UC Santa Barbara researcher who traveled to Antarctica nine times talks about adventures in new book
Bruce Luyendyk says doing research in region means being both a scientist, and explorer at the same time. His team worked 800 miles from the main base camp.
It’s one of the most hostile environments on the planet. But, a Santa Barbara’s researcher’s efforts to see if there was once an eighth continent took him to Antarctica nine times.
"It's kind of escaping to a different world," said Bruce Luyendyk, who was a geophysicist and oceanographer who was a researcher at UC Santa Barbara for decades. He's now a professor emeritus. "It was kind of like being in outer space, with air."
His theory about the eighth continent took him to the Antarctic, as well as to the depths of the southwest Pacific. The idea is that New Zealand is the top of a submerged continent which broke away from Antarctica.
To support his research, it meant going on a series of amazing journeys to one of the most remote areas of the planet.
"There were six of us (on the expeditions), but we had to function as one," said the researcher. "We were 800 miles from the base station at McMurdo, so we were way beyond helicopter rescue range...we were totally on our own."
Luyendyk admits that before he went for the first time, he was skeptical of some of the stories he heard about being there. "People would tell me stories about how hard it was before I went, and I would think there was a little bit of fudging. And then I got there, I figured out nobody is making anything up. It's all true. You don't need to make up a story...it's so hard to work there."
Getting there was a story in itself. He would take a commercial flight from Santa Barbara to New Zealand. A military plane would take them from New Zealand to McMurdo Station. Then, a military transport plane with skis for landing gear would fly them the 800 miles to the research area, where they would work for the next six weeks.
He said they found evidence to back the theories about the land where New Zealand is located splitting away from Antarctica, to create a new continent that's virtually all underwater.

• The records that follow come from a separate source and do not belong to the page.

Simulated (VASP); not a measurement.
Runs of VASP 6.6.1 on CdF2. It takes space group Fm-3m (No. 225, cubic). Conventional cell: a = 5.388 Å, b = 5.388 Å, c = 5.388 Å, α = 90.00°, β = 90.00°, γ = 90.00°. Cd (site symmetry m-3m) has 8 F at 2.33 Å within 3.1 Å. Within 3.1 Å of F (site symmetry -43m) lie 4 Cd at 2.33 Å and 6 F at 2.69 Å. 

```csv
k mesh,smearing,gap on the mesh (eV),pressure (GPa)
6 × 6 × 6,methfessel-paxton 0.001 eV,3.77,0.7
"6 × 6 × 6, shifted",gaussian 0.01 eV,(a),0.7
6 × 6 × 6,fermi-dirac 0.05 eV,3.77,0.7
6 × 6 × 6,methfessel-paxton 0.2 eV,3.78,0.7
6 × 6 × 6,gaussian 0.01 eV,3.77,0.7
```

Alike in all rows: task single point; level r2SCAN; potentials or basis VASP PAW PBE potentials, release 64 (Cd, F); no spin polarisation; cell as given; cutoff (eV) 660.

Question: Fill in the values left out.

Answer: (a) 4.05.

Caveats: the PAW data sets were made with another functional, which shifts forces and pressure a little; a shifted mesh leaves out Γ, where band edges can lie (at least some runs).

And, thanks to some of his graduate students, he even has a mountain named after him. They were camped during an unnamed peak designated as 1070 when a big blizzard hit. They were stuck there for days. The graduate students went through the process to get the mountain named after the researcher. He said it's about the size of the Santa Ynez Mountain range, above the Santa Barbara area.
He’s a part of a number of scientific papers about geological and environmental research. But, his latest writing project is decidedly unscientific. It’s a new book called Mighty Bad Land, which looks at his first expedition to Antarctica.
"The focus of the book is about the human experience of doing this first expedition. There were things that were frightening," said Luyendyk. "Living in a two person tent during a blizzard that goes on for days. That's a scary experience. You lose your tent, and you could be dead."
The Santa Barbara researcher said yes, there was also a certain amount of danger involved. But, he notes there's danger every day, like driving a car from Santa Barbara to Ventura. He said you learned to be careful, and prepared for anything.
Luyendyk aside from the science, the experience was incredible. He said the beauty, and solitude of the continent was amazing. "The place is sublime, and the beauty is untouched. It's a powerful, emotional experience,"
Bruce Luyendyk will do a book signing for his new book from 1-3 p.m. Saturday, July 8 at the Barnes and Noble store at 4820 Telephone Road in Ventura.